Small bit of housekeeping: If you like the show, please rate and review us on Apple Podcasts. We’re considered a “philosophy” podcast and we’d like to bring our brand of cultural studies and critical theory to the top pages of the Apple Philosophy Podcast page. We can’t do it without your help. Thanks!

For this very special episode we were in conversation with the poet Roger Reeves. Listeners of the show will remember Reeves from Episode 8, where we spent the majority of the episode examining his poem “Domestic Violence.”

Reeves joined us to discuss poetry, protests, and his recent essay in The Yale Review, “The Uses of Memory.” We were overjoyed to converse with such a dynamic interlocutor and we look forward to continuing the conversation. Amidst all the chaos and confusion that the nation has been going through, Reeves thoughtful examination of a concept like ecstasy provides a useful and necessary heuristic for balancing the difficult and sometimes contradictory forces at work in contemporary culture. After we said goodbye to Reeves, we continued the conversation and tried to tie Reeves’ work within the frame of the questions that our show has been focused on from the outset: what is the basis and value for critical thought? How can one establish a strong appeal to norms or morals without relying on a metaphysics of presence? These questions will continue to animate our discussions and we look forward to the next opportunity we’ll have to think along side Roger Reeves.

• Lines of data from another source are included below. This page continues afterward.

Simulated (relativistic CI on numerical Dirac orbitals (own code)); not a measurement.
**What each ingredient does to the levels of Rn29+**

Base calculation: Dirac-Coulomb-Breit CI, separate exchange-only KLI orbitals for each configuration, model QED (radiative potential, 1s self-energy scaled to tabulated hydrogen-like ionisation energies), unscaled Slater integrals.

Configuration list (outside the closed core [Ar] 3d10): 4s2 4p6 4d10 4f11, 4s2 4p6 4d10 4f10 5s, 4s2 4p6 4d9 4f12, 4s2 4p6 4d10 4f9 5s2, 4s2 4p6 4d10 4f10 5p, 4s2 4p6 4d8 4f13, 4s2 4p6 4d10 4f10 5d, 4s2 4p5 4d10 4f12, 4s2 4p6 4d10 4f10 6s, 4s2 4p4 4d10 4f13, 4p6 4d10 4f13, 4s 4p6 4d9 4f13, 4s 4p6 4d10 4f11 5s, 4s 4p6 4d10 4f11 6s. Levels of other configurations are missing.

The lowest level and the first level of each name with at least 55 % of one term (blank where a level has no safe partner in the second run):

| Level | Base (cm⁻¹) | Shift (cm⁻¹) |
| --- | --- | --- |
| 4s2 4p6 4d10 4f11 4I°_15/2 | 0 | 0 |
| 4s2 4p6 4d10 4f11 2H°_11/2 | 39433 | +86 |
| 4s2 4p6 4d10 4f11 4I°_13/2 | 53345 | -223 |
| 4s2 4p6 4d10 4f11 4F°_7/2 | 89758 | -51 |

Below is the written version of the intro we put together for Roger. We hope you enjoy this conversation as much as we did while having it:

Our subject today is poetry. What is it. Where is it. Why must it. Ezra Pound said of his epic The Cantos - that the epic is poem containing history; of his work as a whole, in Canto 116, he wrote “the beauty is not the madness / tho my errors and wrecks lie about me / I cannot make it cohere.” T.S. Eliot said of the the lyric poem that it is neither “didactic nor narrative, nor animating any other social purpose” — it is the poet’s expression of the pursuit of pure verse, “an obscure impulse.” Theodore Adorno, contrary to Eliot, says “Today, when individual expression, which is the precondition for the conception of lyric poetry, seems shaken to its very core in the crisis of the individual, the collective undercurrent in the lyric surfaces in the most diverse places: first merely as the ferment of individual expression and then perhaps also as an anticipation of a situation that transcends mere individuality in a positive way.” Adorno argues that the lyric expresses the universal experience of no universality, and this negative expression may become the basis of a radical version of sociality.

Our guest, Roger Reeves, is a poet. He has written epics and lyrics. We asked Roger what we ask all of our guests: what are you reading and what are you thinking about? The epic of Gilgamesh. the jazz of Ornette Coleman. The essays of James Baldwin. The lectures of Audre Lorde. Perhaps the answer to our questions of poetry may be found 4700 year span of human culture.

In his essay, The Uses of Memory, Roger develops and political aesthetic theory of ecstasy, an essay that among its many virtues also redeems Eliot: “Ecstasy as inhabiting as beyond that liberates from future and past through non-attachment. Ecstasy as that which can detach us from the teleological.” Later he adds… “Ecstasy is a pinching, a theft of beyond-pleasure while being surveilled, prodded, and poked, and persecuted.” Reeves writes of ecstasy because like all great poets and thinkers, he is searching for another pattern: “we are constantly embarking upon a process that is amorphous, vanishing, renewing, and transfiguring itself into another pattern, even as we seek to make one.”

And with that said we welcome Roger Reeves to Beautiful Losers…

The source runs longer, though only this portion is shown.